Driveshaft (RWD)



Periodically lubricate any places where parts meet along the driveshaft.

Driveshaft Balance

Driveshafts are balanced on the ends, not in the middle. When the driveshaft is out of balance, you can correct it using an on-the-car strobe-type wheel balancer. Heavy spots are counterbalanced by installing hose clamps with the screw positioned on the opposite side of the heavy spot. The pinion nose end of the driveshaft is where most of the first order driveline vibrations come from. Driveshaft flanges are sometimes balanced. This is to compensate for runout created during manufacturing. Weights will either be on the front of the flange or the outside depending on whether the correction was for flange runout or differential balance. Runout on the flange is checked with a dial indicator. It is limited to 0.006” when there is no weight on the flange.

One end of the driveshaft is balanced first. After the other end is balanced, the first end is rechecked. A transducer is a good tool for testing for driveshaft imbalance. This is part of an on-the-car wheel balancer. It is mounted on the differential case, under the pinion gear.

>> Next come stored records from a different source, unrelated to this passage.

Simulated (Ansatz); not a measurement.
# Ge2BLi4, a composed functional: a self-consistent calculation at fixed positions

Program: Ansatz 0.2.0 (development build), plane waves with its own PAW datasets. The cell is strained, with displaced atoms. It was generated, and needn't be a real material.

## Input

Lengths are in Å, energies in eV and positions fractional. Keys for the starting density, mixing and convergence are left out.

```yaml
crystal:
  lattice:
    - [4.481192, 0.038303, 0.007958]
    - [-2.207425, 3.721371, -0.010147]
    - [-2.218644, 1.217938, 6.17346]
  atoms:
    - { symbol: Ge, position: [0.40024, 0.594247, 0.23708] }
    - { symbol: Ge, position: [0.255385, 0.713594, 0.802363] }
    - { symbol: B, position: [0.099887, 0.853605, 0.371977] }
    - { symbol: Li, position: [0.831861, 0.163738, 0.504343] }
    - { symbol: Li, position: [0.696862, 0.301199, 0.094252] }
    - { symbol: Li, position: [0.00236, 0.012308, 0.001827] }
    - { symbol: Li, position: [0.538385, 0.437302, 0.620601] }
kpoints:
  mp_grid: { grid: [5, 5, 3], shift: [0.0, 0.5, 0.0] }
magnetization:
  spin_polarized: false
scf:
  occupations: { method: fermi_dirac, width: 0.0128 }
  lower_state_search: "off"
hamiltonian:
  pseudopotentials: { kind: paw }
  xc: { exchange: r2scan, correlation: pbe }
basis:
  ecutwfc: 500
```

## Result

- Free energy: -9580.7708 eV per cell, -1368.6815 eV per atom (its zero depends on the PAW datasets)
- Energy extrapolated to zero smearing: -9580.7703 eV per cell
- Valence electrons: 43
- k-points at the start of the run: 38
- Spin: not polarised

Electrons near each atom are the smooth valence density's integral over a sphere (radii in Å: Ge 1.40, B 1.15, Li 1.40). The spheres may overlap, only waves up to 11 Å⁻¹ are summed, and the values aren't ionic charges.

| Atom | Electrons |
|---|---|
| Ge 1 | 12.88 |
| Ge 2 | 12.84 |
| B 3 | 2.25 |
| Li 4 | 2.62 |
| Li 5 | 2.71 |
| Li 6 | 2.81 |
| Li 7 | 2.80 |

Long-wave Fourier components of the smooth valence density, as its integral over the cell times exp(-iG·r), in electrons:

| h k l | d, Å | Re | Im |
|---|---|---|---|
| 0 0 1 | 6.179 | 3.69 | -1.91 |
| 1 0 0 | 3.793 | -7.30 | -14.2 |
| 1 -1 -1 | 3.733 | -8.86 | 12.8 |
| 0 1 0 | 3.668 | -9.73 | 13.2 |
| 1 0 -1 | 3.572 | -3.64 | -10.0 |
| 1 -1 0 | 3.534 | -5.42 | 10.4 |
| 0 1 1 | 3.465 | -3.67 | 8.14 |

A transducer is a magnet that is spring loaded on both sides. It moves back and forth in a coil of wire, sending a signal to a meter in response to vibration. The drive shaft is marked anywhere with a piece of chalk. When the driveshaft is spun at the speed where the vibration occurs, the transducer triggers a strobe light. When the light illuminates the mark at the same place (6 o'clock, for instance). At this position, the heavy spot on the driveshaft is on the bottom of the shaft.

Large hose clamps are positioned on the shaft opposite the heavy spot. Then, the shaft is spun again to see whether more clamps are needed to correct the problem. You can move the hose clamp to one side to see if the vibration improves. If is gets worse, try it in the other direction.

Driveshaft balance can also be checked without special instruments. First, put four numbers around the circumference of the driveshaft. Because imbalance can be related to runout, put the #1 mark at a point opposite to the amount of greatest runout. Put the clamp with the weight at the #1 position and run the shaft. Check to see if it feels better or worse. Then, move it to the #2 position and try it again. Try all four positions. You are trying to find out where to put the weight.

When you find the best position, move the hose clamp halfway between the numbers to see if the vibration improves. If it gets worse, try it the other direction. When you find the best position, add another hose clamp and repeat the procedure. The clamps can be separated to fine-tune the amount of weight needed.